It was only a few years ago when it was genuinely hard to find a good video game in the horror genre. The AAA publishers had all but decided they were done making them, and the indie scene was almost nonexistent. Then along came a game called Amnesia: The Dark Descent.
Finding immediate success, Amnesia propelled a new breed of survival horror into the spotlight and may have almost single handedly revitalized the genre. Now, the people behind Amnesia have released a brand new experience even more terrifying than the last in the form of Soma.
In this article, we’ll break down the different aspects of Soma, highlighting pros and cons with the story, gameplay, atmosphere, and more.

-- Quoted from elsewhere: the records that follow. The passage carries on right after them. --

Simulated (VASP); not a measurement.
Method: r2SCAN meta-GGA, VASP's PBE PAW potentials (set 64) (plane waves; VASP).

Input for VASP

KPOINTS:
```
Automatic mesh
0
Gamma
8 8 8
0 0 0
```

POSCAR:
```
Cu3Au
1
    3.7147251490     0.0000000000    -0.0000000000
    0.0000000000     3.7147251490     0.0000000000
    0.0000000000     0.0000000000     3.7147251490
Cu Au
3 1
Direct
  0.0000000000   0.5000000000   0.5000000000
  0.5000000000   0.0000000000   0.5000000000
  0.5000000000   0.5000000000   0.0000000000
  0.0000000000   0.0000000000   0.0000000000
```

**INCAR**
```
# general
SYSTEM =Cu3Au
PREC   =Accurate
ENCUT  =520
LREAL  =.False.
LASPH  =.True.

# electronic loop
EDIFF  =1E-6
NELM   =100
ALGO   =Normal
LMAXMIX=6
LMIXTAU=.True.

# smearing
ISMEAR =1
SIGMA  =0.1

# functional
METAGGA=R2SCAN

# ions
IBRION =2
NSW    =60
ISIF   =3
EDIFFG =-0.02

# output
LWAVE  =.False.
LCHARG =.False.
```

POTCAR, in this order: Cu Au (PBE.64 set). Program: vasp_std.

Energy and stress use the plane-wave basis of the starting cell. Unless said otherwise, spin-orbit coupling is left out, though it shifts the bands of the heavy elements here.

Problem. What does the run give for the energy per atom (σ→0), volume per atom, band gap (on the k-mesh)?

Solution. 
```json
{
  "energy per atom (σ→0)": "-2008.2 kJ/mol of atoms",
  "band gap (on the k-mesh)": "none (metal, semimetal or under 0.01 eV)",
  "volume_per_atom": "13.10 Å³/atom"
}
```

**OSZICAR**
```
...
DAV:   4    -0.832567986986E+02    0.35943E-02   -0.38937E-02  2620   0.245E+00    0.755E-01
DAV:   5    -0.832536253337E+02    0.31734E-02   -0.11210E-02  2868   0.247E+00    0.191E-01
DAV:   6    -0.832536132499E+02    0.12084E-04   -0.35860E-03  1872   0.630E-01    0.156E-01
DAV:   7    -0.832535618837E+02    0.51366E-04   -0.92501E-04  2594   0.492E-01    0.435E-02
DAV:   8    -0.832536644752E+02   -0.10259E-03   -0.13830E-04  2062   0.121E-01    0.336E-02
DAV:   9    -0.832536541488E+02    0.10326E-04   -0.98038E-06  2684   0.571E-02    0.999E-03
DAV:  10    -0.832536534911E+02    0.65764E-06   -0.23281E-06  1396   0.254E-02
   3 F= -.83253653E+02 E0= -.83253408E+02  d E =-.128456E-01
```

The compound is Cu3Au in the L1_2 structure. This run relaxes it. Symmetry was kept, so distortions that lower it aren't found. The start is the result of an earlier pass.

|Type of game:||Survival Horror|
|Total Play Time:||10 hours|
|System Requirements:||CPU: Intel® Core i3 / AMD A6 2.4Ghz
GPU: NVIDIA GeForce GTX 260 / AMD Radeon HD 5750. OpenGL 3.3
RAM: 4 GB
OS: 64-bit Windows Vista or newer
HDD Space: 25 GB
The World of Soma
In this section, we’ll be taking a look at the various parts that make up the whole that is Soma. We’ll examine the game’s atmosphere and location, the protagonists, the overall storyline, and any DLC or expansions it may have. By the end, we’ll make a judgement on how well the game performed overall, and whether or not it truly lives up to the praise it’s received since release.
Atmosphere & Location
Soma is set in a collection of derelict scientific research bases located across the bottom of the ocean. From the moment the real story starts, you can already get a sense that something bad has happened before you’ve even had a chance to begin your adventure. Between the dimly lit hallways, the ever-present dampness of the environment, robotic scrap littered about, and an oily black goop of mysterious origin, everything about the visuals tells you you’re about to have a bad time.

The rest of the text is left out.